Monday, May 7, 2018

When Opposables Become Oppositional

Tuesday's task oriented completion, (rather than body awareness oriented completion) of a long weeding fest left me with such sore thumbs that I think they conspired to give me a bad cold so I wouldn't go outside again for a few days. 

Saturday, we had a professional weeder work magic with the thigh-high wild oats, fox-tails, and thistles that overtook the entire lower portion of the garden. All weeds LOVED the winter rains and begrew themselves with such beauty (if you like the look of them billowing and prickling in the wind), and pride (yes, weeds look proud... and smug too. I can't wait for the summer goat fest eating them all down to the ground in the park just across the road! Why, I even saw one wild grass thumb its nose at me!) 

My thumbs, if they had their way, would luxuriate in hot epsom soaks and deep rest each day and stay as far away from garden gloves as they could. They're begging for a paraffin soak they saw in some fancy catalog, but have never tried. I said, maybe.

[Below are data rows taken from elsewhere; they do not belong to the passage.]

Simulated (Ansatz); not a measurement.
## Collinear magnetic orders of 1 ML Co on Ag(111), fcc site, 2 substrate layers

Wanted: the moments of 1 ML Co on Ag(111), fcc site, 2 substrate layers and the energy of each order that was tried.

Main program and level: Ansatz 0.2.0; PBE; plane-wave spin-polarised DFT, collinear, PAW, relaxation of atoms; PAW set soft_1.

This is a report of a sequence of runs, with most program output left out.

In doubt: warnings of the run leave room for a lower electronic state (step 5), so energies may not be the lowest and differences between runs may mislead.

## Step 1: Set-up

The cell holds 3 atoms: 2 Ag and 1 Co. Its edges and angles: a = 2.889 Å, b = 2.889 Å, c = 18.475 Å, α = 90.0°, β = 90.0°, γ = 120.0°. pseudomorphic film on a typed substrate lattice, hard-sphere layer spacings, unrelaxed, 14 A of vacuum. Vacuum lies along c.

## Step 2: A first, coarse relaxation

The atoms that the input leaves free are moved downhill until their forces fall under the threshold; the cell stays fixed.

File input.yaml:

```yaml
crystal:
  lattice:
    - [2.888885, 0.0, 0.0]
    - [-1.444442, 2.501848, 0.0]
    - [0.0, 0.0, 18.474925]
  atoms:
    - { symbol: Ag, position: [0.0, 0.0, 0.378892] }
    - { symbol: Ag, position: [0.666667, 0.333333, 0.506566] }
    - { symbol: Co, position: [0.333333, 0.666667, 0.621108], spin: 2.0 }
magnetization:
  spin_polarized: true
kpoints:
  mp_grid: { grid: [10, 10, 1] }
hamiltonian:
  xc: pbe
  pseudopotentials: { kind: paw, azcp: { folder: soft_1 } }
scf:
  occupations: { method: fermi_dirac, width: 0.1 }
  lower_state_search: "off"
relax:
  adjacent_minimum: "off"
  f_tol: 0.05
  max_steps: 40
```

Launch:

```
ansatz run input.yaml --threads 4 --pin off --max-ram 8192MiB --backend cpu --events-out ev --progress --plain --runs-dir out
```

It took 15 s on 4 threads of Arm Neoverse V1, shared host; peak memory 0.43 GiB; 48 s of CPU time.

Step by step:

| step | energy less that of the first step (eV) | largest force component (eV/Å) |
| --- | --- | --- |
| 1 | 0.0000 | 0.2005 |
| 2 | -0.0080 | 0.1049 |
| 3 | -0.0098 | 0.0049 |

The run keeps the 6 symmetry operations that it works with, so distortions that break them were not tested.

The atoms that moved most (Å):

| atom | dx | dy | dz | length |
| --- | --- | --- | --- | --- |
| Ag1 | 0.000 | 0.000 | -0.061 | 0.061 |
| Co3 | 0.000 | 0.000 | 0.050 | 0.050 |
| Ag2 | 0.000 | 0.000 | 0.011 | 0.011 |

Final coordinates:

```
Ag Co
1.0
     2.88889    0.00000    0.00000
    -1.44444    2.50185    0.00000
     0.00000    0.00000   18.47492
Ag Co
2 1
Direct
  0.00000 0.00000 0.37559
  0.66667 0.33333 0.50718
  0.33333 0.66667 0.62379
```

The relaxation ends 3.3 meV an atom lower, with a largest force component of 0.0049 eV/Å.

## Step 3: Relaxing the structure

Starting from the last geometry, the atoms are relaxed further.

I promised them that this morning all we needed to do was some straight digging. No pincer grasp required. We're simply putting in earth the Iris rhizomes a friend gave me. And hey, I reminded them, it wasn't so bad breaking up the clay with the pitchfork yesterday, was it?  (Grudging shrug from the impossible opposable duo.) And the Dogwood tree looks happy there in the corner of the front yard near Sir Mergatroid Redwood, I reminded them. Maybe YOU can come up with a name for the Dogwood? I encourage my grand digits. Naw, they remind me, when it comes to spoken word, we're all thumbs.

Sigh... What shall we name the Dogwood... Maybe Sir Marvin, after our last fine and noble four-legged friend, Marvin Gardens?